Modest in ambition and charm, 5 Flights Up, a deftly played two-hander starring Morgan Freeman and Diane Keaton, feels a lot like a Hallmark Channel movie that just so happened to land a couple of cinema legends in leading roles. But movie-star charisma goes a long way, as evidenced by the film’s opening moments, when we see these two wonderful performers settled into the comfy comic rhythms of an old married couple who have been together for so long they practically complete each other’s sentences.
Alex is a painter, Ruth’s a retired schoolteacher, and boy, has their Brooklyn neighborhood changed over these past 40 years. After learning they might be able to land upwards of a million dollars for their cozy fifth-floor Williamsburg walk-up, the two attempt to sell it with the help of Ruth’s high-strung realtor niece (Cynthia Nixon, giving a performance considerably less at ease then her co-stars). After all, Ruth and Alex aren’t going to be able to climb those stairs forever.

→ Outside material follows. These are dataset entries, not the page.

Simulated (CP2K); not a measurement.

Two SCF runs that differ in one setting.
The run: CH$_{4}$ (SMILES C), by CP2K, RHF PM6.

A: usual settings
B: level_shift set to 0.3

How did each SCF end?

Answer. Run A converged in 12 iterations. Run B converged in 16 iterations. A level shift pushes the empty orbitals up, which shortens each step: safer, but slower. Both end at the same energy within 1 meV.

Set over a chaotic weekend of New York real-estate marketing maneuvers that will only seem cartoonish to those unfamiliar with the actual insanity that goes on in that city, 5 Flights Up occasionally pauses for tender moments and offers hints of being about much more than the film actually is. It really shouldn’t be such a novelty to see a movie about two senior citizens that doesn’t portray them as clumsy, sex-crazed curmudgeons for cheap laughs, but here we are.
Freeman and Keaton have beautiful chemistry, with his folksy, seen-it-all gravitas balancing out her dizzy neuroses as they beam at each other adoringly. At least for a little while, it looks as if 5 Flights Up is going to confront issues of aging that are dealt with every day by moviegoers but seldom seen onscreen. There comes a time when we all have to move on and secure a future, even if that means saying goodbye to a place you dearly love.
Sadly, the movie instead cops out, tables all these concerns and positions Ruth and Alex as the last soulful bohemians in Brooklyn, taking a heroic stand against one-dimensional, gentrifying villains and their awful cellphones. Nixon’s brittle realtor bears the brunt of it in an exceedingly uncharitable portrayal, eventually sputtering obscenities on a street corner for the audience’s easy derision.
Director Richard Loncraine cut his teeth on edgy big-screen theater adaptations like Dennis Potter’s Brimstone & Treacle (1982) and Ian McKellen’s 1930s-set take on Richard III (1995). Here, though, he downshifts into agreeably gooey sentimentality, swaddled in burnished cinematography and cozy music cues. 5 Flights Up is not an unpleasant film – watching Freeman and Keaton is too much of a treat – but it is a false one that was tantalizingly close to being true.